£136,000 repayment trap hitting certain Brits | Personal Finance | Finance
Certain Brits earning between £45,000 and £50,000 are being caught in a costly “repayment trap” that could see them hand back nearly three times what they borrowed, new analysis warns.
Research by wealth manager Rathbones shows those on mid-range salaries can end up repaying more than both lower and higher earners – simply because they stay in debt the longest. A graduate starting out on around £47,000 with a £50,000 Plan 2 student loan could repay a staggering £136,000 over 30 years, making it the worst financial outcome under the current system.
The figures expose what experts describe as a “student loan danger zone” where earnings are too high to benefit from a meaningful write-off, but not high enough to clear the debt quickly.
At the same time, there is enormous confusion about the income thresholds at which graduates start to repay their loans.
And the situation is further complicated by the fact that people who go on to postgraduate study, such as for a Masters degree, will have to start repaying at a much lower income threshold, which can grab a signiificant chunk of their pay.
Why middle earners lose out
The problem lies in how interest builds up. Those in the £45k–£50k bracket make steady repayments but not enough to significantly reduce the balance, allowing interest – capped at up to 6% – to accumulate for decades.
Ed Wood, financial planning director at Rathbones, said:“Many people assume the highest earners are worst hit by student loans, but the reality is more complex. Middle earners can end up paying the most simply because they’re trapped repaying for longer, allowing interest to build up year after year.”
How earnings affect total repayments
The analysis, based on a £50,000 Plan 2 loan, shows a stark contrast depending on salary:
- £30,000 starters repay about £50,000 over 30 years, with much of the balance written off
- £40,000 starters repay just over £100,000, yet still don’t clear the debt
- £47,000 starters repay the most at around £136,000
- £50,000 starters repay roughly £122,000
- £63,000 starters repay far less – about £90,000 because they clear the loan quicker
Higher earners avoid the trap because their salaries are sufficient to cover interest from the outset, stopping the debt from ballooning. Meanwhile, lower earners repay less overall because a large chunk of their loan is eventually written off after 30 years.
Mr Wood added: “The headline debt figure can look frightening, especially for lower earners, but what really matters for most people is the monthly repayment, not the balance. In that sense, student loans behave far more like a graduate tax than a conventional debt.
“But as earnings rise over time, the maths shifts – and paying the loan off can start to make sense.”
Families stepping in
The findings come as families grapple with whether to pay tuition fees upfront.
Mr Wood said: “From experience with clients, many parents and grandparents have high expectations for their children or grandchildren and assume they’ll go on to earn strong salaries. As a result, they often plan to pay university fees upfront to spare them the burden of student debt.

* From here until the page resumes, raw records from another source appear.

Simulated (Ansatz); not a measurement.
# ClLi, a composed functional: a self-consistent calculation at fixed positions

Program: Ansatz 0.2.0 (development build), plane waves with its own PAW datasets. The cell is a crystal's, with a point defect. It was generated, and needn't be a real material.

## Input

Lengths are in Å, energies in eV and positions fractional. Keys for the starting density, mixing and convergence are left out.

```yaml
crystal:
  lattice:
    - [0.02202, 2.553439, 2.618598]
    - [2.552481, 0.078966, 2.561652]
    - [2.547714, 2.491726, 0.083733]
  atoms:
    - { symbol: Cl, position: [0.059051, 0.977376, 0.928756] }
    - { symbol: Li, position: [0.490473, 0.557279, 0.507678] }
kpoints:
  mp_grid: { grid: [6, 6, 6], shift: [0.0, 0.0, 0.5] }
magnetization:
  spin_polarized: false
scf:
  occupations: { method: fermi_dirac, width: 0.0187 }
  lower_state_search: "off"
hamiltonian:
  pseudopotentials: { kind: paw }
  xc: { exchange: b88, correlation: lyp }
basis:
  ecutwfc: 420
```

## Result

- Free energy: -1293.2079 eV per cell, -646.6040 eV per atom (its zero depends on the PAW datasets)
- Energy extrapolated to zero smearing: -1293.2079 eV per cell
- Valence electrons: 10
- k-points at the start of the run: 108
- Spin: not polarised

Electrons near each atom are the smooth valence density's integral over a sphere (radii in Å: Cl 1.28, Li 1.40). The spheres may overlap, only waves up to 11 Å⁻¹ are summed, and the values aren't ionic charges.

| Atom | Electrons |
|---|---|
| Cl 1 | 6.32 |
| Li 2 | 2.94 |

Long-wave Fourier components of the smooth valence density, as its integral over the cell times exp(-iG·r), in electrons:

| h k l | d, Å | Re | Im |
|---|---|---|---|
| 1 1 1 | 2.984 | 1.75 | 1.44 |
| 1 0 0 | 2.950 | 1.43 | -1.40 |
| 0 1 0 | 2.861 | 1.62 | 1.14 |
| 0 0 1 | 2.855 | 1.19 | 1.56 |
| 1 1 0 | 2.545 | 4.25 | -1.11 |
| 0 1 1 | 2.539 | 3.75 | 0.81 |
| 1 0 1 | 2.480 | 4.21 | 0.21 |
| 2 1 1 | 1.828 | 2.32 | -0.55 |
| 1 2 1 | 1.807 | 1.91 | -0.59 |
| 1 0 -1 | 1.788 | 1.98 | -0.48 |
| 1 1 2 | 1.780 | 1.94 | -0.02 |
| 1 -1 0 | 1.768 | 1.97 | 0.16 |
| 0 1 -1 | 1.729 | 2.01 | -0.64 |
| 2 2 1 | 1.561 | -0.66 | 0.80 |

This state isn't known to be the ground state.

“Grandparents may also see a double benefit: helping with fees now while potentially reducing a future inheritance tax bill. However, there’s no one-size-fits-all answer. The key is understanding how student loans actually work before making any irreversible decisions.”
Should you overpay?
The research suggests overpaying only makes sense in specific cases – particularly for graduates likely to become higher-rate taxpayers.
Key points include:
- Monthly repayments matter more than the headline debt
- Middle earners often pay the most overall
- Overpaying tends to suit higher earners
What are the repayment thresholds?
Income threshold confusion
A major source of confusion is that there isn’t just one student loan system – and repayment thresholds vary depending on both the plan and whether the loan is undergraduate or postgraduate.
Undergraduate loans (England)
- Plan 1: repay 9% of income above £24,990
- Plan 2: repay 9% above £27,295
- Plan 5: repay 9% above £25,000
Only one of these applies at a time, depending on when you studied.
Postgraduate loans
- Repay 6% of income above £21,000
This sits on top of any undergraduate repayments. That means some borrowers repay both at once – potentially losing up to 15% of income is an individual is above the relevant income thresholds
All repayments are automatically deducted through PAYE and managed by the Student Loans Company.